Consistent Hash Principle and GroupCache Source Code Analysis

Consistent Hash is often used to alleviate the problem of large cache failures caused by scaling up and down nodes in distributed caching systems. Consistent Hash is more of a load balancing strategy than a Hash algorithm.

GroupCache is an official golang distributed cache library that includes a simple implementation of Consistent Hash. The code is available at github.com/golang/groupcache/consistenthash. This article will provide insight into the principles of Consistency Hash based on GroupCache’s Consistency Hash implementation.

This paper will focus on the following points.

the cache failure problem faced by traditional Hash-based load balancing during cluster expansion and contraction.
the principle of Consistent Hash.
how Golang’s open source library GroupCache implements Consistent Hash.

Caching problems due to cluster expansion and contraction

Let’s look at the traditional Hash-based load balancing and see what problems are encountered when the cluster is scaled up or down.

Suppose we have three cache servers, each used to cache a portion of the user’s information. The most common Hash load balancing practice is that for a given user, we can calculate the hash value of the user name or other unique information, and then divide the hash value by 3 to get the cache server corresponding to that user. This is shown in the figure below:

consistent-hash

When we need to expand or reduce the capacity of the cluster, adding or reducing some server nodes will cause large cache failures.
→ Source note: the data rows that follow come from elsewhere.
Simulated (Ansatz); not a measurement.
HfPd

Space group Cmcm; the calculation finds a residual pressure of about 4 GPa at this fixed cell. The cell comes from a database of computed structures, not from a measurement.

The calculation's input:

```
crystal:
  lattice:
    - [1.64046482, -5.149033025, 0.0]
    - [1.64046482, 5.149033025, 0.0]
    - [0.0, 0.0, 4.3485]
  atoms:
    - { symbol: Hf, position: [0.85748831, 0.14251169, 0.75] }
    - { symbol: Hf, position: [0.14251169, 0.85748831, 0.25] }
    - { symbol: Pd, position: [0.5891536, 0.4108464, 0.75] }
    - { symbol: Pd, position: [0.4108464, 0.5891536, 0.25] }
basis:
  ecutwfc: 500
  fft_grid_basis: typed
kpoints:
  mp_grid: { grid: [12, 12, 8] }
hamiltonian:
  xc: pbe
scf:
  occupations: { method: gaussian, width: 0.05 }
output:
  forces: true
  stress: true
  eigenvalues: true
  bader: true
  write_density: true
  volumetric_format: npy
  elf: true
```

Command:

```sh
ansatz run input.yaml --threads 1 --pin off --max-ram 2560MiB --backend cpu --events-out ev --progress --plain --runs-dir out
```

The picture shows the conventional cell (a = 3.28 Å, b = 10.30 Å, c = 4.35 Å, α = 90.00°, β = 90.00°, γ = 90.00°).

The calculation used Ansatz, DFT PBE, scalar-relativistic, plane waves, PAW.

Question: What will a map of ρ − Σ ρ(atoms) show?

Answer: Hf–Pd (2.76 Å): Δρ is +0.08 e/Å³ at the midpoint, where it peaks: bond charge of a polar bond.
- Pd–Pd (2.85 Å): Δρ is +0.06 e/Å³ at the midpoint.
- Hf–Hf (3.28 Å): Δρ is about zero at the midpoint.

For example, if we need to expand a server from 3 to 4 cache servers, then the previous policy of hash(username) % 3 will be changed to hash(username) % 4. The whole load balancing policy is completely changed and there is a risk of hash failure for any user.

And once the cache fails en masse, all requests cannot hit the cache, and the client requests directly to the back-end service, the system is likely to crash.

Principle of Consistent Hash

In response to the above problem, if we use Consistent Hash as a load balancing strategy for the caching system, we can effectively alleviate the cache failure problem caused by cluster expansion and contraction.

In contrast to the direct hash modulo the target Server, Consistent Hash uses ordered Hash ring to select the target cache Server, as shown in the following figure.

Consistent Hash

For this ordered Hash ring, each node in the ring corresponds to a cache server, and each node also contains an integer value. The nodes are ordered by that integer value from smallest to largest.

For a given user, we still first compute the hash value of the user name. Then, we search the Hash ring in order of value size, from smallest to largest, and find the first node that is greater than or equal to that hash value and use it as the target cache server.

For example, we have three nodes Node-A, Node-B, and Node-C in the hash ring with values of 3, 7, and 13, respectively, and assume that for a user, the hash value of his username is 9, and the first node in the ring greater than 9 is Node-C, then Node-C is chosen as the cache server for that user. Node-C

Cache Failure Mitigation

The above is the normal use of Consistent Hash. Next, let’s see how Consistent Hash copes with the expansion and contraction of the cluster.

When we expand the cluster and add a new node New-Node, assuming the value of the node is 11, then the new ordered Hash ring is as follows.

Cache Failure Mitigation

Let’s look at the cache invalidation scenario: in this case, only the data cache with hash values between Node-B and NewNode (i.e., (7, 11]) is invalidated. This data, which was assigned to node Node-C (value 13), now needs to be migrated to the new node NewNode.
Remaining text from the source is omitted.